Disney’s Magic Makers: Frank Thomas
Welcome to part three in our look at Walt Disney’s “Nine Old Men.” Our previous posts have featured Les Clark and Ollie Johnston. This week, we look at Frank Thomas.
Contents:
Biography
Work at the Studios
Spare Time & Retirement
Frank Thomas, born September 5, 1912, was raised in Fresno, California. At the age of nine, he asked his father (President of Fresno State University) how he could make money by drawing pictures. Many years later, as a sophomore at Fresno State, Frank decided to merge his art interest into the motion picture business. Frank went on to study at the Chouinard Art Institute (after finishing his education at Stanford) where he eventually met another Stanford graduate who told him about job openings in the Disney Studios art department. On September 24, 1934, Frank Thomas joined The Walt Disney Studios as employee no. 224 and was assigned to work on “Mickey’s Elephant.”
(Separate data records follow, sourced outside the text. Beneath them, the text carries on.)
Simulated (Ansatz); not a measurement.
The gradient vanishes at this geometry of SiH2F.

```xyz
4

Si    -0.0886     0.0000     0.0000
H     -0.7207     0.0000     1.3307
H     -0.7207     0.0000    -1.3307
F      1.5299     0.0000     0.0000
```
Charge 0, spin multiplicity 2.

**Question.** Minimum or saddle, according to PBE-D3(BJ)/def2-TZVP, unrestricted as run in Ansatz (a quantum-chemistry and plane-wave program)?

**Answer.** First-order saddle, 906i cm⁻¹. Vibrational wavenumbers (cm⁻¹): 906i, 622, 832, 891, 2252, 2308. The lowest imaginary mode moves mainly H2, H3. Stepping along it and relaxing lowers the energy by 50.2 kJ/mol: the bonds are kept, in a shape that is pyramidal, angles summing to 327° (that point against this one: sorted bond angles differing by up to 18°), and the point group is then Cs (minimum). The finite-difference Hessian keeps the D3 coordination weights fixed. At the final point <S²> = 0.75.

Scenes animated by Thomas include the dwarfs crying in front of a “sleeping” Snow White; the spaghetti-eating sequence in Lady and the Tramp; Mickey Mouse and the king in The Brave Little Tailor; German dialogue scenes in a WWII Propaganda film Educate for Death; Mickey and the bear in The Pointer; Pinocchio singing at the marionette theatre; Flora, Fauna, and Merryweather in Sleeping Beauty; Merlin and Arthur as squirrels and the wizard’s duel scene in The Sword in the Stone; King Louie in the Jungle Book; Winnie the Pooh and Piglet; the dancing penguins in Mary Poppins; Bambi and Thumper learning how to ice skate; as well as several villains including the Queen of Hearts, Captain Hook, and Lady Tremaine. Thomas believed that characters needed personality in order to be loved by the audience. If the character has no personality, then the audiences aren’t able to relate to that character.
In his spare time, Frank played piano for Disneyland’s Firehouse Five Plus Two, which included fellow Disney animator Ward Kimball.
Thomas retired on January 31, 1978, (after 45 years at the Studios) and went on to co-author four books (Disney Animation: The Illusion of Life, Too Funny For Words, Walt Disney’s Bambi: The Story and the Film, and The Disney Villain) with friend and fellow ex-animator Ollie Johnston.
Thomas and Johnston have been caricatured by Pixar artist Brad Bird in The Iron Giant (as a Train Engineer) and in The Incredibles (as a passer-by).
Thomas was inducted as a Disney Legend in 1989, and died on September 8, 2004.